The quantities in figure 6 are estimates of the square roots of the variance components. In the ANOVA approach we square the estimates from the ANOVA column of figure 6 and express the first three numbers as a percentage of the last of these squared values to obtain a table of variance components as shown in figure 7. Since the last component is the sum of the first three components, it is customary to express each of the first three components as a percentage of the last component.

**ANOVA relative utility:** Once we have the estimates found above we will want to use them to obtain a statistic that will characterize the relative utility of the measurement system for measuring this product. The standard statistic for this purpose is the estimate of the *intraclass correlation coefficient*. This statistic is found in figure 7:

This value is properly interpreted to mean that the variation in the product stream accounts for 94.75 percent of the variation in the product measurements. Conversely, the repeatability and reproducibility combine to account for 5.25 percent of the variation in the product measurements.

The intraclass correlation coefficient defines that percentage of the variation in the product measurements that is directly attributable to variation in the product stream. This fact makes it easy to explain in practice. The fact that it has a fine ancestry of high-brow mathematical statistics dating back to the 1920s makes it the traditional measure of relative utility of a measurement system for a given application. Accept no substitutes.

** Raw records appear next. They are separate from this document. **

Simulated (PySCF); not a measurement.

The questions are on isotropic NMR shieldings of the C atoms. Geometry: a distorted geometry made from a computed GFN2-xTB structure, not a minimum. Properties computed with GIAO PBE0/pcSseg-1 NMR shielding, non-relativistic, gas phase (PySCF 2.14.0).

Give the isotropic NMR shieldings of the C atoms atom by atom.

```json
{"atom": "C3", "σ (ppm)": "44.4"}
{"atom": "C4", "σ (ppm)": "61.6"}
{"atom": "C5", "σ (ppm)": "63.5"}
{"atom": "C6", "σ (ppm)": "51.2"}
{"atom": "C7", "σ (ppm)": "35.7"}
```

With the EMP approach we end up with essentially the same estimates of the standard deviations for repeatability, reproducibility, and product variation as obtained from the other two approaches. As with the ANOVA approach we can square the values in the EMP column of figure 6 to create the table of variance components for the EMP approach seen in figure 8. Once again, we express each of the first three values as a percentage of the last value.

Here our estimate of the intraclass correlation coefficient is 94.37 percent. So we estimate that about 94 percent of the variation in the product measurements is attributable to the variation in the product stream, and less than 6 percent is due to repeatability and reproducibility. Thus, the EMP approach yields an estimate of the intraclass correlation coefficient that is essentially identical to the value found using the ANOVA approach. Even though the numbers are slightly different, the overall interpretation remains the same with EMP as with the ANOVA approach.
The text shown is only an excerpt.